Ontario universities accepted a record number of students last year, 50 per cent more than a decade earlier, and there hasn’t been enough new classroom space to accommodate the crunch. That means officials can’t always find classroom space within the normal nine-to-five work day.

At Laurier, registrar Ray Darling says the main reason for scheduling such early classes is “quite simply a lack of space.” In 2011, Laurier demolished a building that housed many business classes in order to begin construction of their new Global Innovation Exchange (GIE) building, set to open in 2015. That resulted in a “space crunch.” The original plan was to schedule some classes on Saturdays but after a backlash against that proposal, the school opted to put some first-year classes early in the morning. He thinks the schedule might return back to normal in 2015.
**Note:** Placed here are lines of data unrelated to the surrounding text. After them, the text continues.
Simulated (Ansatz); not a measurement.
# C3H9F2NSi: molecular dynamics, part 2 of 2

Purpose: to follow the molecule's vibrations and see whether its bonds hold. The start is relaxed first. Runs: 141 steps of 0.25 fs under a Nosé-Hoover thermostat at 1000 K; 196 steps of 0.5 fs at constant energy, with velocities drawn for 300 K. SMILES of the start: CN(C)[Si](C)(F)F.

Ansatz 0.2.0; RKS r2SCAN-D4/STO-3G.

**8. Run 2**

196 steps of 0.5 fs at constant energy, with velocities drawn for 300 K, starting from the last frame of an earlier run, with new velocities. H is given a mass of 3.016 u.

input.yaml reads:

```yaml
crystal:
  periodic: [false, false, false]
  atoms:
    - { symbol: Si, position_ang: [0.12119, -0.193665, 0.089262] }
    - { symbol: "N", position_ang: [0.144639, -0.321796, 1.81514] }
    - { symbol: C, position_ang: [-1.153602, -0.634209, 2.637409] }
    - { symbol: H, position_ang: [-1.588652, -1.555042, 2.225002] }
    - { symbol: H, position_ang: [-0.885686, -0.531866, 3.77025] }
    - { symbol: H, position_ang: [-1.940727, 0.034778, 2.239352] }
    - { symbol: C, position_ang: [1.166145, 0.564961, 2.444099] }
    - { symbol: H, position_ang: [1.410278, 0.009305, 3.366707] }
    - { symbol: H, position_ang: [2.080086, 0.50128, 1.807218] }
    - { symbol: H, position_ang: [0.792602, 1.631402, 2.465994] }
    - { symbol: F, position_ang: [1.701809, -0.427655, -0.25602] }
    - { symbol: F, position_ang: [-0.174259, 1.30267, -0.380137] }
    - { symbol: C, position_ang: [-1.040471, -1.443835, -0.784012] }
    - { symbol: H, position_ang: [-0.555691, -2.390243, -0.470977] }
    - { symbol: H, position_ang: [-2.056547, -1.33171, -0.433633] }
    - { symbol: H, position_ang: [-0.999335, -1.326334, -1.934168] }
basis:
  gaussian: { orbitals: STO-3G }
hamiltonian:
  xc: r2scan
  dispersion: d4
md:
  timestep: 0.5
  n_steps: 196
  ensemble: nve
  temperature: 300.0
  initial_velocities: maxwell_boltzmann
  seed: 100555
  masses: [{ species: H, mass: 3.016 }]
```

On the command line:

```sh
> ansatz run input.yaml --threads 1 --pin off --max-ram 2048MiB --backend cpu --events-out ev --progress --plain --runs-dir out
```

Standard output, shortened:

At Ryerson University, registrar Charmaine Hack gives a similar explanation for scheduling classes as early as 8 a.m., calling it a “practical necessity.” She says 8 a.m. classes are nothing new and has received complaints about them for years from students and instructors.

Brittany Starkman, a second-year Radio and Television Arts student at Ryerson, says her main problem with the 8 a.m. classes, which she had little choice but to take, was her 90-minute commute from Richmond Hill, Ont., which meant getting up before 6 a.m. “It sucked,” she says. “I had to make arrangements to stay over downtown or I’d just skip,” she says. Skipping was a waste of money.

Some feel differently. Second-year Ryerson nursing student Olivia Kavanagh says she enjoys 8 a.m. classes because she finishes earlier. “It’s over and I still have the rest of the day.”

Sarah Cunningham-Scharf is a journalism student at Ryerson University.